Private ACT/SAT tutoring

If your high stats kid is looking for a little bit of money I would suggest him/her doing some private ACT/SAT tutoring. My D19 started her first client yesterday. She is charging $25 per hour. I think she will do 6-8 hours with this person before the June test.

We threw something up on facebook and got a client and she might have another one once school is done for the year over the Summer.

We figure that there are parents that will pay that rate in our area. She might as well use those brains and her score to get paid. D19 figures it beats flipping burgers for 3 hours.

My only regret is not thinking of this idea 11 months ago when D19 got her ACT score. She could have been doing it all senior year. Now she only has until mid-August.

Ever since D19 gave up her sports senior year she has been trying to make all the money she can.

High scoring kids don’t necessarily know how to teach low scoring kids how to improve though. Or know how to each, period. If this is a thing a kid is good at, it would also be terrific service for the title one schools etc. As a parent, I would not pay a HS kid with a high score unless they had been proven. Make sure to keep some good records. Grumpy parents of unsuccessful kids will blame their tutor.

I was thinking the same thing as @Sybylla . High stats kids with no teaching experience can probably help other high stats kids in a useful way, simply by doing/practicing/discussing questions… But kids who really struggle need a professional tutor, and even then it is a formidable undertaking.

I think the title is a little misleading, as it implies that someone wants advice on whether they should go for private tutoring. This post almost sounds like advertising. How is it relevant that your D has been trying to make all the money she can? I apologize if this is simply the OP being conversational, but if that’s the case, perhaps this should have been posted in the parent cafe.

I’m a professional test prep tutor. It’s taken me years of doing this to get to where I’m at now. Every student has his or her own issues and there is no “one size fits all” approach In general, my easiest and least lucrative students are the really intelligent high stats kids. They mostly just need to become familiar with the test and maybe learn some time management tips.

It’s fine if someone wants to hire OPs daughter for test prep, but effective test prep (especially if a parent is looking for merit aid, or aiming very high, etc…) usually needs someone with more than just a high score.

She should be very careful in how she promotes herself. I totally agree with the people above who have said if parents pay and see no improvement they will be very unhappy. We paid 150 an hour to a tutor who brought my daughter from a 1430 PSAT to a 1560 SAT. We consider that money well spent. My daughter didn’t need tutoring on the material; she needed tutoring on the test - on how to take the test and master it.

If your DD can get $25 per hour by tutoring the SAT, my advice is for her to sign-up as many people as are willing to pay. Is she likely to be as effective as a $150 per hour tutor? Of course not but there is a benefit in getting the students to spend time on the SAT.

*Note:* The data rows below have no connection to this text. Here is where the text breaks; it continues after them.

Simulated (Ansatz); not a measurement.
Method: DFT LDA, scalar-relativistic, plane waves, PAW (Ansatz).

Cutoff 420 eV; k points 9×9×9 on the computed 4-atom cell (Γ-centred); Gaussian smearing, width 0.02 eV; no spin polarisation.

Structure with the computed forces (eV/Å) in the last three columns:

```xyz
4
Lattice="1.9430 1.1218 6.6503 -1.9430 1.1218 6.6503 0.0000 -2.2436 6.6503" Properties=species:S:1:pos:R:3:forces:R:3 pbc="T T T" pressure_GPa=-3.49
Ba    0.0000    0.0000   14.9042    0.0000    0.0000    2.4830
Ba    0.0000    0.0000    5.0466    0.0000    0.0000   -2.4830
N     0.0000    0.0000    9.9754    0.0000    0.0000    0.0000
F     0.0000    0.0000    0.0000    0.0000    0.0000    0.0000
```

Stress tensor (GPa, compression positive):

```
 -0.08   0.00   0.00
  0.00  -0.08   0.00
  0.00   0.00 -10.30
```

As to the purchasers of such a service … caveat emptor.

Good idea! How did she plan the curriculum?

I posted this as an idea for other kids to maybe give it a shot themselves and make a little money.

Kids in NHS at D19’s school do tutoring all the time. It is part of service hours.

No good deed or potential bad idea ( I am not suggesting either in this case)- goes unpunished on CC. Collegiate shark tank.

Very true. My D was asked by the GC to tutor. She was also asked by a Korean family who lived on our street to tutor their young children in English. For that she was compensated. :slight_smile:

@privatebanker so true. so true

Dd19 tutors both for NHS and privately for pay, but we hired a specialized SAT tutor for her, as well as her siblings. It’s more than just content. As for making money, dd14 is at a birthday party dressed as Elsa from frozen, with tips she can make almost $100 an hour! She only makes $20 an hour babysitting.

“She only makes $20 an hour babysitting.”

Lifeguards around here are getting less than half of that. I am getting the sense that pools are getting desperate too.

Babysitting is way more work than lifeguarding, if done correctly. She picks up from school, takes them to the park, bike rides, plays games, cooks, cleans up, changes diapers, plus she is on an on call basis, not regular scheduled hours. Some gigs start before 7 am, some end at 2 am.

Lifeguarding can be a little boring, until something happens, and then it is not.
Usually pays 15 an hour here.

I’d say caution is needed on both end of this. Not every kid who scores high can verbalize strategies for others or break down and teach/review problem areas.

We paid for online tutoring done by college students and it was extremely low quality “tutoring”. It was pretty much timed tests and correcting with no remediation or review. It definitely was not worth it. Luckily my kid got a great ACT score, but it was almost the same great score he got before tutoring. He was near the top of the test, but I think with some targeted math tutoring and review he could have bumped that score. I specifically asked the tutor to focus on that area.

Sometimes paying $25 an hour for teen to sit with another teen just to jump through some practice tests is enough. If my kid did this I’d want to advertise what their constraints are and price accordingly.

I typed out a long response to all the naysayers and then promptly deleted. Whatever.